“We’ve learned a crucial lesson in the past few months: our democracy is not as easily ‘deconstructed’ as Steve Bannon might have hoped” Lawrence Douglas
We have learned one crucial lesson since January 20 – we are not Germany in 1933. I shared the fear that Trump represented an existential threat to American democracy. I am not convinced those fears have been entirely allayed. But the first hundred days of the Trump presidency have demonstrated that American institutions and traditions of democratic constitutionalism are not as easily “deconstructed” as Steve Bannon might have hope.
We should be proud of the resistance shown by our civil society. Ordinary citizens have taken to the streets in record numbers; we have confronted our representatives in town-hall meetings; we have flooded members of Congress with letters and emails; we have organized ourselves into groups such as Daily Action, mobilizing the energies of millions unwilling to quietly acquiesce in the destruction of American democracy.
In one weekend, the ACLU received more online contributions than it typically receives in six years. Art supply stores are enjoying gravy days, as Americans race to purchase poster boards and magic markers, the low-tech tools of peaceful protest.

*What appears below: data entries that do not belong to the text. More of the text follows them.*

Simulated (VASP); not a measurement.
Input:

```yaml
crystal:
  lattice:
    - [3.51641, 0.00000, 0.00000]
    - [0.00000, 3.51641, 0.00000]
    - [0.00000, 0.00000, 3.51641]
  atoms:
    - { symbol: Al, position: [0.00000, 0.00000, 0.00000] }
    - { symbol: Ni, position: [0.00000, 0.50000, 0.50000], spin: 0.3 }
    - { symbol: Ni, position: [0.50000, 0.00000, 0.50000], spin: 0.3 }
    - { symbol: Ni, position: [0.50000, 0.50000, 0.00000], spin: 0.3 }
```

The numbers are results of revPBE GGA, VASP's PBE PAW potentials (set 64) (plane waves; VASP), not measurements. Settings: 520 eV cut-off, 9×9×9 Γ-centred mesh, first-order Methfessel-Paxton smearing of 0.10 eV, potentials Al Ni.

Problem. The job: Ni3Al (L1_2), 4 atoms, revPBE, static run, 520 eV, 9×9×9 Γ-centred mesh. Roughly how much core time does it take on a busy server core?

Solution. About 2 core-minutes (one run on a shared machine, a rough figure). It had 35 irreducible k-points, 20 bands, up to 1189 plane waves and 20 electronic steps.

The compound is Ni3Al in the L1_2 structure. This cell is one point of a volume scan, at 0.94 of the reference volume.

We should be proud of our “so-called” federal judges, who, in jurisdictions from Massachusetts to an “island in the Pacific,” have put a stop to Trump’s travel bans and now have barred the administration from penalizing sanctuary cities by withholding federal funds. These judges, appointed by Democratic and Republican presidents, have demonstrated the indispensability of judicial independence to the maintenance and preservation of constitutional values.
We should likewise feel grateful for the work done by our great institutions of “fake news” that have withstood unprecedented attacks from the president, and have worked tirelessly to subject Trump’s lies and distortions to the rigors of fact-checking and critical scrutiny.